April 13, 2006

Vital Service, Vital Talks
For SHARE and city, there’s light at the end of the tunnel

By ADAM HYLA
Editor

Cross your fingers. The four-month dispute between the city and its largest and cheapest shelter provider may soon have a happy ending.

The city’s Human Services Department (HSD) and SHARE/WHEEL made good progress in discussing their differences over the Safe Harbors data collection system Monday. The parties drafted a mutual agreement that they have refused to disclose to the press — not until their constituencies sign off.

The final agreement may look something like what City Councilmember Nick Licata proposed about a month ago: that SHARE, the city’s largest and most cost-efficient provider of shelters, collect demographic information on those who sleep in them on a quarterly basis, with no personal identifiers (name, date of birth, gender, Social Security number) needed.

That the parties are still talking is a victory in itself. The Very Rev. Robert Taylor, Dean of St. Mark’s Episcopal Cathedral, gets lots of credit for using the gravitas of his position to convene Monday’s meeting. Our respect also goes to City Councilmembers Nick Licata and Jan Drago, who have succeeded in keeping the issue alive in the face of a slow-moving bureaucracy. Drago worked with the Mayor’s Office, and Licata originated the proposal for the manual survey that SHARE/WHEEL and Seattle’s Human Services Department (HSD) discussed for four sessions before talks finally broke down. The talks mediated by Taylor picked up where these left off.

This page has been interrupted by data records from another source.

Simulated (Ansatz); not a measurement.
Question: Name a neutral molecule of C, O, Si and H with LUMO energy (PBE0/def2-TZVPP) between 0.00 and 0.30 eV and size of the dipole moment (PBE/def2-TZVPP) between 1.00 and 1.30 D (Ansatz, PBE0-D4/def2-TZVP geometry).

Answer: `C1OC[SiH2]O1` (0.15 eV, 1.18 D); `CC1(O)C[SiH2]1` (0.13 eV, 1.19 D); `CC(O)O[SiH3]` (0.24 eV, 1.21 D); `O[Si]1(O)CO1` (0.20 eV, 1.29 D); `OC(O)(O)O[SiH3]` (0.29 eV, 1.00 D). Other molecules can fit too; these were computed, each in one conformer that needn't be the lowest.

SHARE/WHEEL has objected to the personal data system on grounds that are both logistical — that residents at self-managed shelters won’t interview each other about their personal backgrounds, or enter information into computers that they don’t have — and moral. People shouldn’t have to release their personal information to receive a necessity of life.

But perhaps the most compelling argument for SHARE/WHEEL is that data collection shouldn’t trump the direct services that keep people alive tonight.

The 13 congregations that host SHARE/WHEEL shelters, their leaders, and other sympathizers in the religious community have never lost sight of this fact. In a public break much touted by HSD officials, the Interfaith Task Force on Homelessness urged the homeless group to drop its opposition to Safe Harbors. A letter stating that there was “no more time, nor need, for oppositional tactics” became public.

The city seized on this as a sign that resistance was cracking. They were wrong. When SHARE threatened to encamp 300 homeless people in three downtown parks, the community — the 13 churches, their members, and others — made it clear that they would support homeless people squatting in a city park to protest the loss of shelter.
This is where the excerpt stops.